Screen capture from the Sea Level Trends tool

Sea Level Trends

View regional trends showing the direction and magnitude of sea level change at 240 sites around the world. Click any site for a detailed time-series graph and the long-term linear trend.

The NOAA Center for Operational Oceanographic Products and Services has been measuring sea level for over 150 years, with tide stations of the National Water Level Observation Network operating on all U.S. coasts. Changes in mean sea level, either a sea level rise or sea level fall, have been computed at 128 long-term water level stations using a minimum span of 30 years of observations at each location. These measurements have been averaged by month to remove the effect of higher frequency phenomena (e.g., storm surge) in order to compute an accurate linear sea level trend. The trend analysis has also been extended to 240 global tide stations using data from the Permanent Service for Mean Sea Level (PSMSL).
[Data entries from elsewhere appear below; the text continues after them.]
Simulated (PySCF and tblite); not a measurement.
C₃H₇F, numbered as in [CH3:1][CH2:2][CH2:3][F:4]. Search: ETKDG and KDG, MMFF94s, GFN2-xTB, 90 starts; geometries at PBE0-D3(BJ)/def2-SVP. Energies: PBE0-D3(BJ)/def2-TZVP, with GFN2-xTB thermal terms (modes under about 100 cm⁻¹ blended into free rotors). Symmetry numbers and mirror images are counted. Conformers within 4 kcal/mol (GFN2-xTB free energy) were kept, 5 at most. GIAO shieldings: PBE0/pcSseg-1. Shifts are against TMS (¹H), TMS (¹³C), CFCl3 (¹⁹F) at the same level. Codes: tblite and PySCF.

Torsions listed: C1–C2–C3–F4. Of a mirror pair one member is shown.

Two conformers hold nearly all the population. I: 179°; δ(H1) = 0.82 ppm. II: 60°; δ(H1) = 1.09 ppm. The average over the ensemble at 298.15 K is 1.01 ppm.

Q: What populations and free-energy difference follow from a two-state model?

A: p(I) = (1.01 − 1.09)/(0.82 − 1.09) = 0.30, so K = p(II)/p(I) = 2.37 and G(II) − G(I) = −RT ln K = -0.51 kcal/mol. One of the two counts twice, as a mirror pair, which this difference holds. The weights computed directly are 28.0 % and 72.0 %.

The mean sea level trends measured by tide gauges that are presented on this website are local relative mean sea level trends, as opposed to the global sea level trend. Tide gauge measurements are made with respect to a local fixed reference level on land; therefore, if there is some long-term vertical land motion occurring at that location, the relative mean sea level trend measured there is a combination of the global sea level rate and the local vertical land motion. The global sea level trend has been recorded by satellite altimeters since 1992, and the latest calculation of the trend can be obtained from NOAA's Laboratory for Satellite Altimetry, along with maps of the regional variation in the trend. The University of Colorado's Sea Level Research Group compares global sea level rates calculated by different research organizations and provides detailed explanations about the issues involved.